When you walk the Peak Way long-distance walk, you’ll be spoilt for choice when it comes to deciding where to eat.
You might want to try some of the many country pubs where you can enjoy delicious home-cooked food with quality ingredients, often sourced locally. And depending on the time of year, and prevailing weather, you might choose to sample one of the local ales around a log fire or enjoy a glass of wine outdoors, often with a wonderful view of the surrounding landscape.
Then there’s the unique cafes and tearooms where you can enjoy a breakfast, lunch or afternoon tea, or maybe a tea or coffee with a slice of homemade cake.
Or perhaps you’ll treat yourself in one of the restaurants or bistros which offer a wide range from fine dining to less formal menus.
Maybe you’ll decide on fish and chips or a wood-fired pizza to take out, and choose your own spot to sit and enjoy it.
The Peak District has several local breweries and distilleries, several ice cream makers, lots of farm shops and of course Buxton Water which is distributed nationally, and Swizzel Matlow’s famous sweets. And Holdsworth Chocolates makes delicious handmade chocolates. The list goes on!
But in addition, I discovered that the Peak District has invented several foods, most of which are still available today. So, I just had to find out more about these. If you’re like me, you’ll want to try the homemade and locally sourced delicacies when you’re walking the Peak Way. But why not take it a stage further and try out these old recipes as I did. Because amazingly, they’re all available along the Peak Way route.

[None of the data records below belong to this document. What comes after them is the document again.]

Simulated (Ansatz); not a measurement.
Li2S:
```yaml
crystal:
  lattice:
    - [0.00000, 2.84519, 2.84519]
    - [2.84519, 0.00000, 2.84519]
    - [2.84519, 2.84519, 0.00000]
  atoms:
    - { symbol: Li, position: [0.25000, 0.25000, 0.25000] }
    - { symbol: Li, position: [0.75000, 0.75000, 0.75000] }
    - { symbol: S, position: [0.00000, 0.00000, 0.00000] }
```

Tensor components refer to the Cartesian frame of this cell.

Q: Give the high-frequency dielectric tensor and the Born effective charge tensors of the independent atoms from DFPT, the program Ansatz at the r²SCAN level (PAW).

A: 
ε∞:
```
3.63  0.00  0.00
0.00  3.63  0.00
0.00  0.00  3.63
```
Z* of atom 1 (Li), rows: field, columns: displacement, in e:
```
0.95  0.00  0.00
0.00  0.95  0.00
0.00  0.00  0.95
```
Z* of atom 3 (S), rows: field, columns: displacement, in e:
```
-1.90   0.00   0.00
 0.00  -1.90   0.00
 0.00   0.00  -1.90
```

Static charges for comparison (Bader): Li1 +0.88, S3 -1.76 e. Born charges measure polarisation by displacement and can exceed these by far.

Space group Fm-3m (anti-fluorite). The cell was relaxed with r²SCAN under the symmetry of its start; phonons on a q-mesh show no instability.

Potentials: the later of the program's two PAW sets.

When you arrive in Bakewell, you won’t help but notice that there are quite a few shops and cafes offering Bakewell Pudding, arguably the most famous of desserts made in the Peak District. Despite the popular story that it was created by accident by a cook at the town’s Rutland Arms (formerly White Horse Inn), some claim that its origin can be traced to cookery books from around 1830. The Old Original Bakewell Pudding Shop has the fascinating story of the birth and the subsequent evolution of the Bakewell Pudding on its website. Their Bakewell Puddings are still made by hand from the secret recipe today. You might also like to try the Bakewell Tart, which apparently was developed as a variant of the Pudding later in the 20th century and looks very different. Naturally, when I was walking the Peak Way, I picked up both of them to try.
Another recipe that originated in the county, as far back as the 17th century, was for Derbyshire Oatcakes. They are savoury and made from oats, flour, salt, yeast and water and have the appearance of a flattened crumpet. They’re often served with cheese and bacon, but apparently can also be served with sweet toppings such as fruit, honey and yoghurt. I bought some, also in Bakewell and enjoyed them topped with cheese, onion and mushrooms.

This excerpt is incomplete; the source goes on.